ArrowInvalid: Can only convert 1-dimensional array values

Hi ! What version of datasets are you using ?
Also do you know what kind of arrays the Wav2vec2Processor returns ? Ideally it should be numpy arrays

1 Like

Hi @lhoestq ! Thanks for helping…

Here’s the transformers and datasets version I’m using-
datasets 1.11.1.dev0
transformers transformers

And the Wav2vec2Processor returns a dict with input values as key and a list as value. inside the list it has NumPy arrays.
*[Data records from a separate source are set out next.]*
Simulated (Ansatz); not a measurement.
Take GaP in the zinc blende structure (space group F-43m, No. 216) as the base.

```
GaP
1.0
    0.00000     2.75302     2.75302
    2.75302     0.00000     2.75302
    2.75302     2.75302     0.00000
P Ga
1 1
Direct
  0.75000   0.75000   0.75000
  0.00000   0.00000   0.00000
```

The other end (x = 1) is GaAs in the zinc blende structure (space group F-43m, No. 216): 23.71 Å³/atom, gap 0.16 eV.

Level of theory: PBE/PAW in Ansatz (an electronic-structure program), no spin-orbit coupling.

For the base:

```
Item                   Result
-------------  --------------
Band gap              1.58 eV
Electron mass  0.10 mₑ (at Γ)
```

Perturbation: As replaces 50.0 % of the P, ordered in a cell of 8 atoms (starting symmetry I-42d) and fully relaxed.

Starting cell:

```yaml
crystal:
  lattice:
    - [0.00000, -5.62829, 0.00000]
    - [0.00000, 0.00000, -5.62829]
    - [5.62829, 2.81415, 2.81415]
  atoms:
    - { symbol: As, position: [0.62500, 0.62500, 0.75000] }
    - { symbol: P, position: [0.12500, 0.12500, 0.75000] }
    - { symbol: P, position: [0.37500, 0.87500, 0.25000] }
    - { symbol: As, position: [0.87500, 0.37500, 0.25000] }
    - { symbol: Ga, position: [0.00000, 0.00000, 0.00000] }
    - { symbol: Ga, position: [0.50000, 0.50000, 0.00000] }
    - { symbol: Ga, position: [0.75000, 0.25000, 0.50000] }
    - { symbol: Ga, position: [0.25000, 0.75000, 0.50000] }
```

Also here’s the notebook I’m using, not sure if it’d be any help. Thanks

It looks like the fact it comes from the numpy array that has several dimensions. This looks like a bug since multidim arrays are supposed to be supported. Maybe the conversion from numpy to arrow has an issue - I’ll take a look

Thanks for reporting, I’ll let you know when there’s a fix

1 Like

Thanks a lot @lhoestq, that’s really helpful!
btw, I was wondering if there’s any wav2vec2 fine-tuning notebook for classification tasks available from the Hugging Face team?
I’ve found a lot of notebooks from HF (especially by @sgugger) which helped me a lot on NLP tasks, so if there’re some available for audio, that’d be truly helpful!
(also, gently pinging @patrickvonplaten if he has some notebooks on it)

Thanks🙏

1 Like

FYI the latest release of datasets 1.12.1 fixes the ArrowInvalid error :slight_smile:

1 Like